If McConnell and Boehner won’t stand up to their crazy caucuses and begin to carve out some room to capitulate on the debt limit, I guess it’s up to the media to apply the pressure. They appear to have spent the July 4th holiday recharging and organizing for the task. It’s too early to identify a trend, but there is plenty of evidence that something is afoot. The columns are notable for their tone of disingenuous surprise. Over at The Nation, Jamelle Bowie expresses a common liberal frustration.

For at least four years, Republicans governed with few obstacles to their agenda, securing tax cuts, wars, unfunded new entitlements, and continued deregulation. The results were trillions of dollars in wasted spending, trillions more in lost revenue, deep dysfunction on nearly every level of government, and an economic crisis of nearly world-historical proportions. Despite this, media elites continue to treat the Republican Party – and the architects of its disastrous party – as credible voices on public policy, as if 2001 to 2008 never happened.

Worse, the media doesn’t act like the 2009-2010 Tea Party response to the Obama administration wasn’t a doubling-down on bad ideas that caused untold economic and human misery during the Bush years. If anything, the Tea Party is an ideology that jettisons everything good about the Bush administration and asks for much more of the bad. Bush’s policies were bad for blacks, and he continually worked to disenfranchise the black vote, but he also appointed the first two black Secretaries of State, the first black national security advisor, and the first black Secretary of Education. Bush’s policies were bad for Latinos, but he at least tried to pass comprehensive immigration reform with the help of Teddy Kennedy and John McCain. Bush’s War on Terror often imposed on the rights of Muslims here at home, but he consistently tried to tamp-down anti-Muslim feeling on the right. All of that is gone in the post-Bush Republican Party (note how Michael Steele lost his job at the RNC after presiding over the party’s biggest wins in memory).

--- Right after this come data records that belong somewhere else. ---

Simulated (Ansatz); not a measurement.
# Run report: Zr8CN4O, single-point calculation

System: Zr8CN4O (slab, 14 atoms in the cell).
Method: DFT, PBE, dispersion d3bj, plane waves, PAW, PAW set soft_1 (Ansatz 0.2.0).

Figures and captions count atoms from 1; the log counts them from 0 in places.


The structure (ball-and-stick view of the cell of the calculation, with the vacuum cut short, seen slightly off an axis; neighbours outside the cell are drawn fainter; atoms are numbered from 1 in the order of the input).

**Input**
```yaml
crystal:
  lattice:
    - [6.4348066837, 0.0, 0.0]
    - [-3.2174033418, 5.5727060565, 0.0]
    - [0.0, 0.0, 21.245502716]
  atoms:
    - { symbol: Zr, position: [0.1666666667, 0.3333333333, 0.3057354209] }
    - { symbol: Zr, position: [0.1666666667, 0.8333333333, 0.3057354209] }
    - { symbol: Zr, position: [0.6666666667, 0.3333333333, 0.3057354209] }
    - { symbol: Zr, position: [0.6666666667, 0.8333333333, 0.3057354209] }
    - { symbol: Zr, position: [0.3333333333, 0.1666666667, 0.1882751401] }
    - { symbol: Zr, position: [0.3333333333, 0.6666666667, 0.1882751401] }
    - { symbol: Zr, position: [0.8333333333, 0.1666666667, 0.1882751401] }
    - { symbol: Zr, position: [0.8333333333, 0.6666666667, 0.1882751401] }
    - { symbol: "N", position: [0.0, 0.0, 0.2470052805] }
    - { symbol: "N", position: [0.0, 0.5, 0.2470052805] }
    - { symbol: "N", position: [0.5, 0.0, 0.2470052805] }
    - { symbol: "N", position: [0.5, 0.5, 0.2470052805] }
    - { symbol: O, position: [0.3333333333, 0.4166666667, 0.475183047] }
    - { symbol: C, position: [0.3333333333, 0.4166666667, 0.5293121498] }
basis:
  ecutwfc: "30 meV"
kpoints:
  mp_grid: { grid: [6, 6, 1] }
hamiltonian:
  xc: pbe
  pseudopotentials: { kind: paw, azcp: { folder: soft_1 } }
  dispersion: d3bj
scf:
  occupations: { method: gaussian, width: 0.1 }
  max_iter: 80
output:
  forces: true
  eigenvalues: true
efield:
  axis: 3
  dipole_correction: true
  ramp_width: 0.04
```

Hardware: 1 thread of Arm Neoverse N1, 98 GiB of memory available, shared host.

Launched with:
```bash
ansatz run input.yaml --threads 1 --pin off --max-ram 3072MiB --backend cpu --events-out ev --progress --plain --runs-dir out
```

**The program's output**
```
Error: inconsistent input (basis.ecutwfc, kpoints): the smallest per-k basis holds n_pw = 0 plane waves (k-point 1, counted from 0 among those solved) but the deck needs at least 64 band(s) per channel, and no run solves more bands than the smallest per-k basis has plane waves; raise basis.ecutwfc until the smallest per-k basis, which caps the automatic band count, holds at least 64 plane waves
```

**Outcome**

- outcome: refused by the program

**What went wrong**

On taxes, regulation, and economic policy, the Tea Party doesn’t want to merely return to the disastrous status quo of the pre-recession Bush era; they want even lower revenues and even less oversight, setting us up for bigger deficits, less economic security, and an easier environment to let greed run unfettered to the detriment of sound investment.

People humored conservatives for too long. It’s a little late to declare them beyond the pale of all decent and sane human conduct. Now we have a know-nothing party that is overrun by religious nuts, bigots, homophobes, xenophobes, greedheads, and straight-up kooks.

Both The Hill and the New York Times have articles today about how even the ludicrously insane House Republican caucus isn’t insane enough for their base. Many members are facing the real prospect of a primary challenge if they vote for any conceivable compromise on the debt limit.

This is both why I believe Boehner has to cave and why I fear he won’t. He has to cave because he can only raise the debt limit by crafting a bill that most Democrats want to support. He can’t cave because there is too much pressure on his members to do all kinds of things they simply don’t have the power to do.

It’s probably the case that Boehner has to choose between being responsible for the country defaulting on its debts and losing his job as Speaker. That’s not a painless choice, but it’s an obvious one.

What will he choose?

The media is trying to help him to make the right decision. They may convince Boehner of what he must do, but I doubt they’re capable, at this late stage in the game, of creating the space he needs to convince his crazy caucus and save his job.